France reportedly postpones Middle East peace conference

According to Voice of Palestine radio, France delays talks, with Netanyahu consistently refusing to participate in the summit on premise 'it will not contribute to peace;' report comes one week after Netanyahu told President Hollande he would fly to Paris to meet with Abbas as an alternative option.

France will postpone a proposed Middle East peace conference in Paris to January next year, Voice of Palestine radio reported on Wednesday, with Prime Minister Benjamin Netanyahu refusing to participate and US attendance in doubt.

 

 

France has been trying to persuade Netanyahu, who has repeatedly rejected the conference proposal, to meet with Palestinian President Mahmoud Abbas in the French capital to try to revive moribund peace talks between the two sides.

 

Israel stated its refusal to participate in the talks on a number of occasions, rejecting an ultimatum set by France to recognize a Palestinian state if Paris' efforts to break the deadlock between the warring sides fail. 

 

Netanyahu with French President Francois Hollande (Photo: AFP) (Photo: AFP)
Netanyahu with French President Francois Hollande (Photo: AFP)

 

Voice of Palestine radio quoted Palestinian Ambassador to France Salman El Herfi as saying that Paris had informed the Palestinians of its delay to the peace conference until January "to make better preparations".

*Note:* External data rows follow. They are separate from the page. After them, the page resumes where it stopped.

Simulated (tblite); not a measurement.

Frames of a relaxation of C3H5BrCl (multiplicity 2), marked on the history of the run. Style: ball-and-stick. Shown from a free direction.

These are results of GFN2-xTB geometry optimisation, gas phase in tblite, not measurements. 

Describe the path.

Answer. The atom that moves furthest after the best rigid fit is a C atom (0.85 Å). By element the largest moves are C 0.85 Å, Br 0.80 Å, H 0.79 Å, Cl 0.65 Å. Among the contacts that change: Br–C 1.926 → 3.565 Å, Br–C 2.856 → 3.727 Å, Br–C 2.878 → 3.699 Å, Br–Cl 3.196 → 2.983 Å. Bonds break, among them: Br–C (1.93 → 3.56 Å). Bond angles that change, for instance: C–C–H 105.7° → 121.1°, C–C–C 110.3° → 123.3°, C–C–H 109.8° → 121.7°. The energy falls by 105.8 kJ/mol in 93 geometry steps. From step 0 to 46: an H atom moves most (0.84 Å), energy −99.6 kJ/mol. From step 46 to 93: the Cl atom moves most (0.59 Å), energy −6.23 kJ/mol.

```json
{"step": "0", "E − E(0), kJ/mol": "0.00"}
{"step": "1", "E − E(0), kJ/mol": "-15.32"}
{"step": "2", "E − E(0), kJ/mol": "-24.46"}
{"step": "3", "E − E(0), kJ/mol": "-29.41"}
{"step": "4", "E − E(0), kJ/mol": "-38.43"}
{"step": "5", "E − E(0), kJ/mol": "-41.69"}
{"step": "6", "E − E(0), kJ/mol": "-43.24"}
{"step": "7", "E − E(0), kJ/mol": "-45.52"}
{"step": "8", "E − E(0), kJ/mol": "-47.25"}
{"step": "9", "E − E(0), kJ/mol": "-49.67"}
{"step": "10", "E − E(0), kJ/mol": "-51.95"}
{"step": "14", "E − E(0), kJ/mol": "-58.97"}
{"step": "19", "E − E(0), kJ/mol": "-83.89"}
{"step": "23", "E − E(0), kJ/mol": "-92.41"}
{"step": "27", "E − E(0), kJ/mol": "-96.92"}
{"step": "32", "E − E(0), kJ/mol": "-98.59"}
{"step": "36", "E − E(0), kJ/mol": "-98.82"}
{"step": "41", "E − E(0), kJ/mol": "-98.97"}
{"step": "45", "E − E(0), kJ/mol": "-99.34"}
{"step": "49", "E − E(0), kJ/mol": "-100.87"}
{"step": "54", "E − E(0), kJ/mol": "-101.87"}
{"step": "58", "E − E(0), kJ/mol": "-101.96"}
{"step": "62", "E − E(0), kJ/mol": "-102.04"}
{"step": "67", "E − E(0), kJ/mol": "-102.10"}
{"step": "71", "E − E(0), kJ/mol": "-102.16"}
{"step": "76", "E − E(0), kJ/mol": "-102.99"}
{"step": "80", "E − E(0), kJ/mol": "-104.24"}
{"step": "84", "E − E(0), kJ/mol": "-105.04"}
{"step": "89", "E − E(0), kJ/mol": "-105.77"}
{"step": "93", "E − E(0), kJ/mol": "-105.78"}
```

It said Herfi would meet French officials on Wednesday to discuss the issue and that he had said that if Israel refused to come in January, the international conference would still go ahead, but without the main protagonists.

 

France has repeatedly pushed for resuming the peace process this year, holding a preliminary conference in June where the United Nations, European Union, United States and major Arab countries gathered to discuss proposals without the Israelis or Palestinians present.

 

The plan was to hold a follow-up conference before Christmas with the Israelis and Palestinians involved to see whether the two sides could be brought back to negotiations.

 

The conference of foreign ministers was aimed at agreeing on a joint statement that would reaffirm the two-state solution on the basis of pre-1967 borders and according to Security Council resolutions, diplomats said.

 

The Palestinian mission in Paris was not immediately available for comment. The French foreign ministry declined to comment.

 

Last week, Netanyahu informed Hollande in a telephone call of his willingness to fly to Paris to engage in direct talks with Palestinian Authority President Mahmoud Abbas without preconditions as an alternative to the French-initiated international peace conference. Netanyahu insisted that the conference would 'not contribute to peace.'

 

Suspicions were already rife over French comittment to hold the sumit given the country's doubts about US President-elect Donald Trump's enthusiasm.

 

Despite the claims, however, Abbas advisor Husam Zomlot, who is slated to become the the next Palestinian ambassador to the United States, said that Élysée Palace and the French president already confirmed the date on which the international peace conference would take place, and that Paris was already setting the wheels in motion to bringing about its implementation.